Several manufacturers have also upgraded the suspension designs. For example, Volvo is launching a computer-controlled hydraulic suspension for its A35/40. "Besides dramatically improving comfort and productivity, it provides anti-roll and self-leveling functions by allowing cross flow between cylinders and back to the tank," says Goodman.
Likewise, Terex touts the benefits of its independent front suspension (IFS). "With coil over damper units and half shafts, the truck rides measurably better than non-IFS trucks," claims Emmett. "The advantage translates directly into the potential for a more comfortable ride for the operator. The reduction in vibration in the truck may also increase the life of components."

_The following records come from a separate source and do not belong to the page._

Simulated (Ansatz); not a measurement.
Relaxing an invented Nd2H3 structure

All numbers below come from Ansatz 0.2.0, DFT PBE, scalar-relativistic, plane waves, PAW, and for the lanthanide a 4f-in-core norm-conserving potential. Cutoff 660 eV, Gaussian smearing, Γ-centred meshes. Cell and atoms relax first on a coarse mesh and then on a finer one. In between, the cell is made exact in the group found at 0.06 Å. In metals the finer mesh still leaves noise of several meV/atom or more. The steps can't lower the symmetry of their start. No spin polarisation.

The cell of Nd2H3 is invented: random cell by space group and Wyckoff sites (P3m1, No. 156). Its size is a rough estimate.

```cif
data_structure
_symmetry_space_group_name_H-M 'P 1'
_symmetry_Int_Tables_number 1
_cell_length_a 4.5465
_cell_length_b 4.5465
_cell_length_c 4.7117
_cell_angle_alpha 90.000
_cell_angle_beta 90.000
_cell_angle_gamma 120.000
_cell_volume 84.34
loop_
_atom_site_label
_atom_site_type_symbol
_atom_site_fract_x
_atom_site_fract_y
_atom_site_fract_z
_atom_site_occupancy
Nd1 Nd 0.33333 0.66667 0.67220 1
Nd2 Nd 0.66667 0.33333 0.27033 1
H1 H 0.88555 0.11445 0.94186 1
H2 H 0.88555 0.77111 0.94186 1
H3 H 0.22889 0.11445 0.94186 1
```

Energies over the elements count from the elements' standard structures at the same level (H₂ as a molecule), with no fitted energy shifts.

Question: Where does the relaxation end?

The advent of ejector bodies adds a new dimension to articulated models. "We are seeing a greater acceptance of our ejector truck design," says Schreifels. "By ejecting the load out the back of the truck on-the-go instead of stopping to raise the body, contractors are seeing faster cycle times, down-sized support equipment and the versatility to go places a raised-body truck wouldn't work (under power lines or bridges, spreading on slopes, underground mining, etc.)."
Then there is the emergence of articulated water trucks. "The adoption of articulated trucks as water trucks is a major change to the construction industry," says Emmett. "By combining the go-anywhere ability of the articulated truck with a stable, low-profile water tanker, the new breed of road maintaining water trucks is advancing quickly."
Rigid-frame trucks offer economy
In the right conditions, a 45-ton or smaller rigid-frame truck can be a cost-effective solution. "The justification is simple," says Emmett. "If the haul roads will support application of the rigid, the rigid will be less expensive to operate. But you must consider footing, road width, weather and all of the associated items that impact upon traction."
Sites with well-maintained permanent or semi-permanent roads are good candidates for a rigid-frame truck. "The ideal site for a small rigid-frame truck is a fixed location with excellent haul roads," says Schreifels. "Rigid-frame trucks have demonstrated the lowest cost per ton in applications with good haul roads. If you are worried about productivity in changing conditions, then an articulated truck may be a better fit."
It all comes down to the economics of hauling more material per cycle. Generally, rigid-frame trucks on a site are larger. "Therefore, the rigid-frame has an advantage of transporting more material per cycle," says Emmett. "And that cycle will most likely be on a smoother road. The cycles will be faster and the costs associated with operating, such as labor, fuel, maintenance and ownership, will be less per unit hauled."
Rigid trucks tend to be a more mature product than articulated trucks, but there have been some developments in this market. "Wet brakes are now standard on most brands and computerized drivetrains are common," says Emmett. "The next big leap will be with the introduction of Tier IV engines."
He adds, "There is some movement toward hybrid rigid trucks, but the development is in its infancy. However, climbing fuel prices will help push this forward."
Caterpillar recently introduced center-mounted cabs on its 40- and new 50-ton rigid-frame trucks. "The cab on all of our quarry and construction trucks (40 to 100 tons) is more spacious and has more glass area for better visibility than previous models," says Don Weinhold, market professional at Caterpillar. In addition, there are rear vision cameras for better visibility, automatic retarders and engine brakes, ground level lockouts and other upgrades, which increase the performance and safety of the current generation of rigid-frame models.
Alternative option emerges
In addition to traditional rigid-frame haul trucks, there are other unique options available, including one offered by Western Star Trucks. The company has collaborated with J&J Truck Bodies & Trailers to offer the 6900 XD 40-ton dump. It is designed to maximize shift productivity through efficient fuel consumption, fast cycle times and operator comfort.
This truck features 110,000-lb. planetary axles, a Detroit Diesel 60 Series engine, a fully automatic Allison 4500 RDS transmission and a purpose-built dump box. It boasts stable loaded top speeds of more than 40 mph in the right application.